As part of a Tom Verducci package on Mariano Rivera and his Cutter of Doom, Number 42 finds himself atop Sports Illustrated this week. Here’s what the press release from the sports weekly had to say:
This week’s October 5, 2009, issue of Sports Illustrated, on newsstands Wednesday, features Yankees’ closer Mariano Rivera with the billing One Man, One Pitch: The One and Only Mariano Rivera. As the gates swing open upon another MLB postseason, baseball will once again attempt to divine one of the game’s great mysteries: how a man, closing fast on 40 and armed with but a single pitch, continues to dominate in the clutch like no other player, 13 years and counting.
SI senior baseball writer Tom Verducci reveals that Rivera’s cutter—the defining pitch of his generation—was the result of a happy accident: “God touched Mariano Rivera one June afternoon in 1997, and Rivera shrugged. Just three months into his new role as the closer for a budding Yankees dynasty, Rivera was suddenly unable to throw his signature four-seam fastball straight, not even during his daily toss with pitcher Ramiro Mendoza. Every catch a struggle, Mendoza told Rivera to knock it off, to quit making the ball dip and dart. Rivera assured his friend that he wasn’t doing it intentionally. He was gripping the ball the same way he always had, releasing it the same way he always had. The wicked movement just … happened…. Rivera didn’t have an explanation, and though he says he ‘didn’t have any idea where the ball was going,’ his results did not suffer. He got the save in that game, then in the next three. Still, for a month, he worked with [bullpen catcher Mike] Borzello and pitching coach Mel Stottlemyre to eliminate the cutting action. ‘We were trying to make the pitch stay straighter, [as it had] in ’95 and ’96,’ Rivera says, referring to his first two seasons in the big leagues, ‘but it didn’t work. Then I said, ‘I’m tired of working at this. Let’s let it happen.’ And since that day we didn’t try to straighten it out anymore.’ He smiles. ‘And the rest is history.’ ”

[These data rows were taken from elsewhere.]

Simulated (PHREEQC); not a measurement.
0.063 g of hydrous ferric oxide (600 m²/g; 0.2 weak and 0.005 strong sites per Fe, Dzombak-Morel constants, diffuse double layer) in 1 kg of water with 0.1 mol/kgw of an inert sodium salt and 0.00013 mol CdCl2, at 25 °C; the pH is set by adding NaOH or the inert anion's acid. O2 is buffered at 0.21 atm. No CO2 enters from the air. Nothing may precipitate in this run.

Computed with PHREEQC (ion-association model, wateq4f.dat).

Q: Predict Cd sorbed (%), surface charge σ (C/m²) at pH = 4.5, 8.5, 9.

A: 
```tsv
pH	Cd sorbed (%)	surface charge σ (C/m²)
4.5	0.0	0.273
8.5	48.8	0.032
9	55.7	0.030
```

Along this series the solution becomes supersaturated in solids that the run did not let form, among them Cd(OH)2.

Rivera has become the best closer with the demeanor of a benevolent king; baseball royalty without the arrogance. As a result, he has engendered as much respect from opponents as he has from teammates. Says David Ortiz of the rival Red Sox: “I have respect for Mariano like I have for my father. Why? He’s just different. If you talk to him at an All-Star Game, it’s like talking to somebody who just got called up. To him, everybody else is good. I don’t get it. To him everybody else is the best. It’s unbelievable. And he is the greatest. You know what? Sometimes in those times when he struggles, like when I watch him on TV, I feel bad for him. I seriously do. Good people, you want to do well.”
Those are some might big words of praise from David Ortiz.